The simple answer is that being forced into slavery does not change the ethical status of my actions. I do not recognize the morality or legality of my enslavement, my actions are therefore morally exactly the same as a free person’s actions. I have the exact same natural rights as any other person, regardless of what the slaveholder or the slaveholder’s society claims.
I should therefore treat the slaveholder, the slaveholder’s agents, and the slaveholder’s family just as I would any other person. That is, I can ethically only respond to their actions or threatened actions. I can’t kill a baby just because the baby might grow up to be a slaveholder. I can’t kill someone who doesn’t threaten me with deadly force. In some slaveholding situations I can imagine that every adult member of the slaveholding class and every one of their agents is prepared to threaten me with deadly force at any time, in those cases it would be ethical to use deadly force in return. Under other slave regimes my use of deadly force would be justified in some particular cases and unjustified in other cases.

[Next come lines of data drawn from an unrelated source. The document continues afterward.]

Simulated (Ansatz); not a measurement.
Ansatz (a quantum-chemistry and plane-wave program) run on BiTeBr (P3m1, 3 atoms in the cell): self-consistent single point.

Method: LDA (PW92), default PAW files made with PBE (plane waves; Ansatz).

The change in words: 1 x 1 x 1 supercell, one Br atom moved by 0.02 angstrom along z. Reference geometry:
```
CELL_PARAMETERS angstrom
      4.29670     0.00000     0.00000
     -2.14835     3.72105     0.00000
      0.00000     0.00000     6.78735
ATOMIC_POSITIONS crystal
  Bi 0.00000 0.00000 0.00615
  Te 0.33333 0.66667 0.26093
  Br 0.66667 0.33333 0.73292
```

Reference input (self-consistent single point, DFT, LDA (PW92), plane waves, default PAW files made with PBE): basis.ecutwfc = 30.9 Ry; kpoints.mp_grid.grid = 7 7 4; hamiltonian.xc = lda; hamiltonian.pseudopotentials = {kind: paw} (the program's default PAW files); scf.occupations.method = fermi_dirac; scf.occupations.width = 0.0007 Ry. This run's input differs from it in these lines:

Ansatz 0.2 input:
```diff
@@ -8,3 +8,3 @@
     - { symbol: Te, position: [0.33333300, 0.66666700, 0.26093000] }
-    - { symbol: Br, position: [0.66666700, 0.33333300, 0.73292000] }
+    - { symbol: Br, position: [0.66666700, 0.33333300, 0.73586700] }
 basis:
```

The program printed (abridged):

The fact that I am judged a slave by some people has no bearing on whether my actions are ethical or not. In most cases my ethical relationship to a person who calls himself my owner would be identical to my relationship with a mugger who holds me at gunpoint. I can use deadly force against a mugger in certain circumstances but not in others, the same circumstances would apply to a mugger who called himself my owner and imagined a more long-term mugging. I act to protect myself, if I can protect myself without deadly violence I have an obligation to do so. I also have a lesser obligation to prevent the mugger from mugging other people in the future, just as I have the right to protect myself I also have the right to protect others. But my use of force must be proportionate to the threat offered by the mugger.
Membership in a “class” of slaveholders is irrelevant. Such classes are human-created fictions. Every person is simply a person, their membership in a human-created class is irrelevant, what matters is their actions. If that person engages in unethical actions to you or others your responses to those actions change. But you are not allowed to kill someone merely because he pretends to be your owner, what makes your self-defense ethical or not is whether he threatens you with deadly force.